Posted on March 9, 2012

The American Oil Boom

 The fastest growing states are those with the highest exposure to energy, as exploration and drilling activity is fuelling a surge in growth.

This new energy boom is the result of technological developments that have made the release of oil from shale rock not only feasible, but very profitable at oil prices around $100 or more a barrel. Shale gas has been big energy news for several years as hydraulic fracturing has unlocked huge reserves of natural gas believed to be unreachable as recently as five years ago. This surge in natural gas supply is the primary reason for the plunge in gas prices. Two years ago it was believed that oil molecules were too large to extract from shale. But now, new fracking technologies and horizontal drilling has led to the biggest oil boom in many years. After Russia, the U.S. has now become the largest non-OPEC crude oil producer in the world, followed by Canada.

But the infrastructure has not kept up with supply as there is a shortage of pipeline and refining capacity. Crude oil must be refined to produce gasoline and diesel. Getting the oil to the refineries is a problem and currently, refineries in the U.S. do not have the capacity to handle all of this oil. So gasoline prices remained tied to North Sea Brent crude prices, which have been pushed up by fears of Iranian oil disruption and geopolitical risk in the Middle East. The surge in U.S. (and Canadian) production has held down the price of benchmark U.S. crude oil, West Texas intermediate (WTI), and forced Canadian producers to accept steeper than usual discounts on WTI prices. In response, at least one Canadian oil company temporarily shut down some production.

What has been a boon for the U.S. oil-producing companies and regions is a negative for Canadian oil companies, which carry the burden of oil sands projects that have some of the highest costs per barrel in the world. This could also reduce price-based royalties so important to the budgets of Alberta and Saskatchewan. To alleviate some of the infrastructure problems, an increasing volume of crude oil is now transported by railway and tanker trucks, boosting employment and activity in these industries, but the costs are far higher than pipeline transport. Pipeline bottlenecks remain even as companies drive ahead with plans like TransCanada Corp.’s Keystone XL—at least temporarily delayed for political and environmental reasons—and Enbridge Inc.’s Northern Gateway project, which would deliver Alberta oil sands bitumen to the Pacific Rim market. The Northern Gateway has been in the planning stages for many years, fraught with environmental and political roadblocks.

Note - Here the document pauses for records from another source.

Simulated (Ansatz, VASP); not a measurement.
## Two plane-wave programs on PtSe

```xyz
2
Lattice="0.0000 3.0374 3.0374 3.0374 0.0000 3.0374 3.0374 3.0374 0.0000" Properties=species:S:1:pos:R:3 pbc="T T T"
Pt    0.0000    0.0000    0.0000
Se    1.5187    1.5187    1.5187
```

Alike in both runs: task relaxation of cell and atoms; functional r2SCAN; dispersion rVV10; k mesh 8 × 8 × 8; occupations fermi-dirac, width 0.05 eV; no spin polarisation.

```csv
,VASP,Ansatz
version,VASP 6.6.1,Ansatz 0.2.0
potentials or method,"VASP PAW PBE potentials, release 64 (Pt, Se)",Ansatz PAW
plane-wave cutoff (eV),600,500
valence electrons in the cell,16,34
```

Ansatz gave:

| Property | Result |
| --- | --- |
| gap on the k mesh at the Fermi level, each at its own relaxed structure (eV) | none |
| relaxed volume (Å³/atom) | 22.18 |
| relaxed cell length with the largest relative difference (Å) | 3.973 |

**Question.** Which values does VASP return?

Clearly, with the U.S. becoming less dependent on Canadian oil, Canada has to broaden its customer base to include China, the second largest and fastest-growing consumer of oil. Enbridge is also racing to expand its pipeline capacity in North Dakota, part of the Bakken oil region. Enbridge already has pipeline and rail loading facilities capable of moving 275,000 barrels per day from the region and says it’s looking to add even more pipeline space after 2013, amid forecasts that the Bakken alone will grow to more than one million barrels a day. It’s now at just over 500,000.

Broad-Based Economic Impact The beneficiaries of this shale oil and gas boom are many and diversified both by region and by sector. With an estimated 3,000 new wells slated to be drilled in the next year, it is positive for job creation. Already, the depressed housing industry is stepping up production to house the growing number of oil workers and their families in states from Texas straight up to North Dakota, including Louisiana, West Virginia, Colorado, Montana and Wyoming. Combined with the increasing availability and low price of natural gas, rising domestic oil production is providing a boon to U.S. construction and industrial production. The price of land in these regions has skyrocketed and many small landowners have pocketed huge leasing windfalls, even in places that were formerly considered waste land. Demand for sand, used in the fracking process, has also surged, boosting activity in regions like Nebraska and Wisconsin where sand mines are multiplying rapidly. Boom towns are sprouting up across these states and municipalities are struggling to create the infrastructure necessary to support their new households. Retailers, as well, benefit, as do bankers. Private-equity firms completed $24.8 billion of energy deals of all types last year, up from $8.5 billion in 2010, according to data tracker Preqin. Manufacturing plants are returning to the U.S. to take advantage of cheap natural gas and relatively low unit labour costs, spurring major investments in petrochemical and steel production in the Gulf Coast, Midwest, and Northeast. Households are also benefiting from lower bills for heating and electricity because of cheap natural gas and more and more homes and businesses are switching from expensive heating oil to cheap natural gas. There is a growing demand for gas-powered electricity, and companies like Siemens are opening facilities in the U.S. to build turbines to generate electricity from natural gas. The U.S. trade balance is also supported by these developments.

End of Peak Oil Worries This unexpected boom in oil supply puts to rest the so-called “Peak Oil” debate, where adherents to this theory argued that the supply of oil is fixed and dwindling, as traditional oil wells dry up. They argue that this would lead to much higher oil prices and reduced travel and transport. Some even suggested it would spell the end to globalization.

Not All Rosy With this boom, there are a growing number of concerns. The environmental impacts, though uncertain, are troubling. Potential pollutants entering the air and water supply are of great concern. Drilling is disrupting communities, damaging roads, and increasing costs to local governments. Some are worried about the effect of drilling on earthquakes. Risk of a boom-bust phenomenon, so evident in many oil regions, is also real. Very low prices have already reduced drilling for natural gas, causing job losses and disruption to communities; but mostly, companies have shifted their resources from dry gas drilling to liquids-rich gas and oil drilling. In some regions, like parts of Texas, there are already water shortages exacerbated by the huge volumes of water needed for hydraulic fracking.

Bottom Line: The boom in shale oil drilling is just what the struggling U.S. economy needed. This, along with cheap shale gas, is providing enormous stimulus to many sectors and regions. The Canadian oil and gas industry must export oil to China and the rest of Asia to offset the negative impact of reduced U.S. oil demand going forward. Canadian pipeline companies and oil service companies will continue to benefit from the U.S. boom, and so will other Canadian exporters to the U.S. market. This energy boom is creating jobs and boosting income, assuring the U.S. economy continues to recover.